The statement issued by the UK's select committee for Digital, Culture, Media and Sport accused Mr Schroepfer of failing to answer "nearly 40 separate points", about how Facebook handles users' data and interacts with political campaign groups.

Update 5pm: The DCMS select committee has released a statement calling Mike Schroepfer, Facebook's chief technical officer's testimony "unsatisfactory", citing nearly 40 occasions it says the Facebook executive failed to answer questions sufficiently.

Committee chairman Damian Collins reiterated his request for Facebook founder Mark Zuckerberg to give evidence to the committee in person, threatening to issue a formal summons for him to appear before MPs the next time he visits the UK.

He said in a statement: "Mr Schroepfer, Mark Zuckerberg's right-hand man whom we were assured could represent his views, today failed to answer many specific and detailed questions about Facebook's business practices.

"We will be asking him to respond in writing to the committee on these points; however, we are mindful that it took a global reputational crisis and three months for the company to follow up on questions we put to them in Washington DC on February 8.
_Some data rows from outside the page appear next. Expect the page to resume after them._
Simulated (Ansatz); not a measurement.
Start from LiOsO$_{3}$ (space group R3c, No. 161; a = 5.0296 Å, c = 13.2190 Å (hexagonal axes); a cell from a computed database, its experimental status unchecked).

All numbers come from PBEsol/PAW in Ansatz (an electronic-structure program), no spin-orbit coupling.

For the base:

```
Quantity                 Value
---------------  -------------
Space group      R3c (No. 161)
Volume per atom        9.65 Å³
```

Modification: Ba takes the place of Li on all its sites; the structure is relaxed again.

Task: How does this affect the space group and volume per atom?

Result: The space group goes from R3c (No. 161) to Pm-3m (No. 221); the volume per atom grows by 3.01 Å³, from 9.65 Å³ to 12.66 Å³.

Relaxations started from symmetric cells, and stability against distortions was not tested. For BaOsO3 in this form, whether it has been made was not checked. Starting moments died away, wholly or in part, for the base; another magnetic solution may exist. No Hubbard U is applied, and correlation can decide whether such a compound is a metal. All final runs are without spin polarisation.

"We believe that, given the large number of outstanding questions for Facebook to answer, Mark Zuckerberg should still appear in front of the committee. We note, in particular, reports that he intends to travel to Europe in May to give evidence to the European Parliament and will request that he appears in front of the DCMS committee before the 24th May.

"There are over 40 million Facebook users in the UK and they deserve to hear answers from Mark Zuckerberg about the company he created and whether it is able to keep their users' data safe.

"As an American citizen living in California, Mr Zuckerberg does not normally come under the jurisdiction of the UK Parliament, but he will the next time he enters the country. We hope that he will respond positively to our request, but if not the committee will resolve to issue a formal summons for him to appear when he is next in the UK."

Dominic Cummings, former campaign director for Vote Leave, said Mr Schroepfer's evidence "proves exactly" that the "conspiracy theory" of co-ordination between Vote Leave and Leave.Eu via Cambridge Analytica and Aggregate IQ is "factually wrong".

Writing on his personal blog, Mr Cummings said: "No reasonable person could think that the battle between Vote Leave/me and Leave.EU/Banks to control the official campaign really was a deep cover operation to hide our secret co-ordination over data.

"There are serious issues concerning data, marketing and elections as I said before this conspiracy theory got going. It would be much better for the media to focus on these issues than persist Trump-like with claims that black = white."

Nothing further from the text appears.